Re: [ovs-dev] [External] Re: [PATCH] add pmd scale configuration for phy port rxq

Kevin Traynor Thu, 28 Apr 2022 08:03:39 -0700

Hi, sorry for the slow reply, I was out on PTO.

On 08/04/2022 15:34, Wan Junjie wrote:

On Sat, Apr 2, 2022 at 12:25 AM Kevin Traynor <[email protected]> wrote:


On 29/03/2022 04:26, Wan Junjie wrote:

Hi Kevin,

Thanks for your comments.

On Fri, Mar 25, 2022 at 8:17 PM Kevin Traynor <[email protected]> wrote:


Hi Wan Junjie,

Not a full code review, but comments on the feature below.

On 02/03/2022 10:59, Wan Junjie wrote:

       A pmd would poll all rxqs with no weight. When a pmd has one rxq
       from phy port and several from vhu port, and high loads run for
       both rx and tx, then the vhu can get polled more. This will cause
       the polling for rx of phy port much less than the vhu port. The
       loads for tx/rx will lose balance. With traffic to both directions,
       rx will be limited to a very low rate as phy port get polled less.
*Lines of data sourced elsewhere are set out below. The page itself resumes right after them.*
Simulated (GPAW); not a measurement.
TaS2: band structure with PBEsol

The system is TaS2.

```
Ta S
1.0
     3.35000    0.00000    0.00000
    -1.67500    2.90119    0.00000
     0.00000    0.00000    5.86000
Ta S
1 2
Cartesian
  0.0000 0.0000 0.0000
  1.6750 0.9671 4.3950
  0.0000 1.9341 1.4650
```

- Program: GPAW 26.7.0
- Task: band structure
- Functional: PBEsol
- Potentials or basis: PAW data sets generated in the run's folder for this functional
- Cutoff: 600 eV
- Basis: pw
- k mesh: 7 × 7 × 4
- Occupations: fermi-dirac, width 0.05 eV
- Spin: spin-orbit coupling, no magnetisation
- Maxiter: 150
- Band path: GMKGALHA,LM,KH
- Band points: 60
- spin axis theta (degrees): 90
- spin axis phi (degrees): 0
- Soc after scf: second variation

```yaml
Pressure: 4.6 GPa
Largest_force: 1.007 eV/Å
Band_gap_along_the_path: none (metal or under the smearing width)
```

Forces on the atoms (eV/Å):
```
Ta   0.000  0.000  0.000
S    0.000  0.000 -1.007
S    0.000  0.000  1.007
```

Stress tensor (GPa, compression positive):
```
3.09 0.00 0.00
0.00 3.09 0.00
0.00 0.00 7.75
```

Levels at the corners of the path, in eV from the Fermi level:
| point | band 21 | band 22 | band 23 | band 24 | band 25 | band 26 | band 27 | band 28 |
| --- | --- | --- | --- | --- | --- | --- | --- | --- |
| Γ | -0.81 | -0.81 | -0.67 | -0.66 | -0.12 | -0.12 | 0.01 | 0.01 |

That's an interesting observation.

       For example, originally poll list for each pmd is like below:
       pmd 0  phy0_0 vhu0_0 vhu0_4 vhu0_8 vhu0_12
       pmd 1  phy0_1 vhu0_1 vhu0_5 vhu0_9 vhu0_13
       pmd 2  phy0_2 vhu0_2 vhu0_6 vhu0_10 vhu0_14
       pmd 3  phy0_3 vhu0_3 vhu0_7 vhu0_11 vhu0_15

       With traffic to both directions, rx will be limited to 2Mpps and
       tx is 9Mpps.


Can you explain this a bit more.

Are you saying you have 2 independent paths ?
- an ingress path of phy->ovs->vm, 2 Mpps
- an separate egress path of vm->ovs->phy, 9 Mpps


Yes. There are two independent paths.
The pps numbers‘ ratio is nearly the same with the queues' ratio 1:4.


Don't forget if you poll the nic rxq more often and increase the
throughput for ingress, then there will be less time for the pmd core to
spend polling and processing packets from the vm rxqs, so you will
reduce the throughput for the egress.

The main problem is about fairness. In this case, reducing the
throughput of egress is what we want.

The throughput might be more level between the interfaces, but it should
be a lot lower than the 9 Mpps.

The numbers are real. This is a VM2VM test. While receiving, start a
stream pressure on egress. And they illustrate that the PPS limit is
in accordance with the ratio of phy/vhost.

If this was a PVP test, then egress would be limited by the ingress, so
it should balance out there too.

       This patch provide an option to reinforce the phy port polling.
       Add a configuration for rxq schedule, which will try to balance
       the poll for phy and vhu port. It will increase the poll times
       for a phy port, and interlace the phy rxq and vhu rxq in the poll
       list.

       scale the rxq poll list:
       pmd 0  phy0_0 vhu0_0 phy0_0 vhu0_4 phy0_0 vhu0_8 phy0_0 vhu0_12
       pmd 1  phy0_1 vhu0_1 phy0_1 vhu0_5 phy0_1 vhu0_9 phy0_1 vhu0_13
       pmd 2  phy0_2 vhu0_2 phy0_2 vhu0_6 phy0_2 vhu0_10 phy0_2 vhu0_14
       pmd 3  phy0_3 vhu0_3 phy0_3 vhu0_7 phy0_3 vhu0_11 phy0_3 vhu0_15


This looks a custom scheme that might be suited to only a very limited
config, but it is not clear what that config needs to be, or how it
should work with a different config. The scheme should be more generic
and clear what the behavior will be with any other config
(ports/rxqs/core/pinning etc), or forbidden with other configs.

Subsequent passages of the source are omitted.